Below is a problem I did. I believe I got the right answer. However, I am not convinced my method is correct. I am hoping somebody here can verify that my solution is correct or tell me where I am wrong.
Problem:
Evaluate the following integral by evaluating its limit as a Riemann sum.
$$ \int_0^1 3x^2 \mathrm{d}x $$
Answer:
Here is the definition of a Riemann sum, $R$.

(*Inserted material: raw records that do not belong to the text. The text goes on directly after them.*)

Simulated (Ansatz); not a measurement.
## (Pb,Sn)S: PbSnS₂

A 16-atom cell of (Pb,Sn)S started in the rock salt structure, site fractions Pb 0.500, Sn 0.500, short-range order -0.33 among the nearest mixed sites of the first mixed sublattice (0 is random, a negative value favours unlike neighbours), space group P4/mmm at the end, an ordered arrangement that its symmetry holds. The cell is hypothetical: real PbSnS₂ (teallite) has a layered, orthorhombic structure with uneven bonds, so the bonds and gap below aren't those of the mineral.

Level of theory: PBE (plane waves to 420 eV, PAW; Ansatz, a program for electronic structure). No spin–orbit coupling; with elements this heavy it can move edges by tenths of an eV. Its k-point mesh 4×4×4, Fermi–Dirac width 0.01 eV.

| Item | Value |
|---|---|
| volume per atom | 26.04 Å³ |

$$ R = \sum_{i = 1}^{n} f( x_i ) \Delta x $$
where $ x_i = a + i \Delta x $ and $\Delta x = \frac{b-a}{n} $
Now we have:
\begin{align*}
a &= 0 \\
b &= 1 \\
\Delta x &= \frac{1 – 0}{n} = \frac{1}{n} \\
\int_0^1 3x^2 \mathrm{d}x
&= \lim_{n \rightarrow \infty } \sum_{i = 1}^{n} f( x_i ) \Delta x \\
&= \lim_{n \rightarrow \infty } \sum_{i = 1}^{n} \frac{ f( x_i ) }{ n } \\
&= \lim_{n \rightarrow \infty } \sum_{i = 1}^{n} \frac{ 3 x_i^2 }{ n } \\
&= \lim_{n \rightarrow \infty } \sum_{i = 1}^{n} \frac{ 3(a + i \Delta x)^2 }{ n }\\
&= \lim_{n \rightarrow \infty } \sum_{i = 1}^{n} \frac{ 3(0 + i \Delta x)^2 }{ n } \\
&=
\lim_{n \rightarrow \infty } \sum_{i = 1}^{n} \frac{ 3( i^2 \left( \Delta x\right) ^2 ) }{ n } \\
&=
\lim_{n \rightarrow \infty } \sum_{i = 1}^{n} \frac{ 3 i^2 }{ n^3 } \\
&=
3 \lim_{n \rightarrow \infty } \sum_{i = 1}^{n} \frac{ i^2 }{ n^3 } \\
\end{align*}
Recall that:
$$ \sum_{i = 1}^{n} i^2 = \frac{n(n+1)(2n+1)}{6} $$
$$\lim_{n \rightarrow \infty } \sum_{i = 1}^{n} f( x_i ) \Delta x =
3 \lim_{n \rightarrow \infty } \frac{ n(n+1)(2n+1) }{ 6n^3 } = \frac{3(2)}{6} = 1.$$
To check my answer, I integrate the function.
$$ \left. \int_0^1 3x^2 \mathrm{d}x = x^3 \right|_0^1 = 1 – 0 = 1.$$
Therefore, my answer checks.
Best Answer
I know believe that my answer is correct.